728x90

Context

You have applied the Database per Service pattern. Each service has its own database. Some business transactions, however, span multiple service so you need a mechanism to implement transactions that span services. For example, let’s imagine that you are building an e-commerce store where customers have a credit limit. The application must ensure that a new order will not exceed the customer’s credit limit. Since Orders and Customers are in different databases owned by different services the application cannot simply use a local ACID transaction.

Problem

How to implement transactions that span services?

Forces

  • 2PC is not an option

Solution

Implement each business transaction that spans multiple services as a saga. A saga is a sequence of local transactions. Each local transaction updates the database and publishes a message or event to trigger the next local transaction in the saga. If a local transaction fails because it violates a business rule then the saga executes a series of compensating transactions that undo the changes that were made by the preceding local transactions.

There are two ways of coordination sagas:

  • Choreography - each local transaction publishes domain events that trigger local transactions in other services
  • Orchestration - an orchestrator (object) tells the participants what local transactions to execute

Example: Choreography-based saga

An e-commerce application that uses this approach would create an order using a choreography-based saga that consists of the following steps:

  1. The Order Service receives the POST /orders request and creates an Order in a PENDING state
  2. It then emits an Order Created event
  3. The Customer Service’s event handler attempts to reserve credit
  4. It then emits an event indicating the outcome
  5. The OrderService’s event handler either approves or rejects the Order

Take a tour of an example saga

Example: Orchestration-based saga

An e-commerce application that uses this approach would create an order using an orchestration-based saga that consists of the following steps:

  1. The Order Service receives the POST /orders request and creates the Create Order saga orchestrator
  2. The saga orchestrator creates an Order in the PENDING state
  3. It then sends a Reserve Credit command to the Customer Service
  4. The Customer Service attempts to reserve credit
  5. It then sends back a reply message indicating the outcome
  6. The saga orchestrator either approves or rejects the Order

Take a tour of an example saga

Resulting context

This pattern has the following benefits:

  • It enables an application to maintain data consistency across multiple services without using distributed transactions

This solution has the following drawbacks:

  • Lack of automatic rollback - a developer must design compensating transactions that explicitly undo changes made earlier in a saga rather than relying on the automatic rollback feature of ACID transactions
  • Lack of isolation (the “I” in ACID) - the lack of isolation means that there’s risk that the concurrent execution of multiple sagas and transactions can use data anomalies. consequently, a saga developer must typical use countermeasures, which are design techniques that implement isolation. Moreover, careful analysis is needed to select and correctly implement the countermeasures. See Chapter 4/section 4.3 of my book Microservices Patterns for more information.
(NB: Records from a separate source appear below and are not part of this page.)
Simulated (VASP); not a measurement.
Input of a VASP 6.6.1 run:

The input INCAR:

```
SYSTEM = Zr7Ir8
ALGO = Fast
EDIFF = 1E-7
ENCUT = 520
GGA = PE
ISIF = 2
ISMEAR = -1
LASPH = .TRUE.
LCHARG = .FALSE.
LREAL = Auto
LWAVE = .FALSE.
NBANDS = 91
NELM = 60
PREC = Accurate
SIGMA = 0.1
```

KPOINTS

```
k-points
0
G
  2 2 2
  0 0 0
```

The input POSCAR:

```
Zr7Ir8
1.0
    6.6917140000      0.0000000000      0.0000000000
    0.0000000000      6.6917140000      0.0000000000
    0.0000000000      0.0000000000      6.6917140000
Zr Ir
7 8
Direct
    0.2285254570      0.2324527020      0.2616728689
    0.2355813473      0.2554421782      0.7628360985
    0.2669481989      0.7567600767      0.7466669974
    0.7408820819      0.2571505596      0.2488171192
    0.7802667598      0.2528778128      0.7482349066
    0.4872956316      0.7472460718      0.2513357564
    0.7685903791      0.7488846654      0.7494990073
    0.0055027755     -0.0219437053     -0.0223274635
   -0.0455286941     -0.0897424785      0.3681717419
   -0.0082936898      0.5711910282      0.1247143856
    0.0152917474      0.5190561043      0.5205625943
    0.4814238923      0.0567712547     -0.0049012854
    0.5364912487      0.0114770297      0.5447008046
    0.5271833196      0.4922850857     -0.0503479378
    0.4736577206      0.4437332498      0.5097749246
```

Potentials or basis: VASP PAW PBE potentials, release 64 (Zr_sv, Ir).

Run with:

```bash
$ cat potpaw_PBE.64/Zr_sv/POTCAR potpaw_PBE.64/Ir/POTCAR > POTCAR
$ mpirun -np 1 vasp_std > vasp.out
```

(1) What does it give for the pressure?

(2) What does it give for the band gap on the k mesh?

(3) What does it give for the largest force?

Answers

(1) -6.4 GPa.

There are also the following issues to address:

  • In order to be reliable, a service must atomically update its database and publish a message/event. It cannot use the traditional mechanism of a distributed transaction that spans the database and the message broker. Instead, it must use one of the patterns listed below.
  • A client that initiates the saga, which an asynchronous flow, using a synchronous request (e.g. HTTP POST /orders) needs to be able to determine its outcome. There are several options, each with different trade-offs:
    • The service sends back a response once the saga completes, e.g. once it receives an OrderApproved or OrderRejected event.
    • The service sends back a response (e.g. containing the orderID) after initiating the saga and the client periodically polls (e.g. GET /orders/{orderID}) to determine the outcome
    • The service sends back a response (e.g. containing the orderID) after initiating the saga, and then sends an event (e.g. websocket, web hook, etc) to the client once the saga completes.

Learn more

Example code

The following examples implement the customers and orders example in different ways:

728x90

https://developer.atlassian.com/server/confluence/pagination-in-the-rest-api/

728x90

https://www.geeksforgeeks.org/unified-modeling-language-uml-class-diagrams/

 

Class Diagram | Unified Modeling Language (UML) - GeeksforGeeks

A Computer Science portal for geeks. It contains well written, well thought and well explained computer science and programming articles, quizzes and practice/competitive programming/company interview Questions.

www.geeksforgeeks.org

https://velog.io/@khyunjiee/UML-Class-Diagram

 

'Architecture' 카테고리의 다른 글

Pattern: Saga  (5) 2024.09.27
Pagination in the REST API  (0) 2024.09.24
Pagination 101: why it matters and how to do it right in your API  (0) 2024.08.22
[UML] How to appear typedef in C++  (0) 2024.08.12
728x90

APIs (Application Programming Interfaces) are a way for software applications to communicate with one another. They allow developers to create applications that use data and functionality provided by other software systems. APIs are used extensively in modern software development, and they are an essential part of building scalable and performant applications.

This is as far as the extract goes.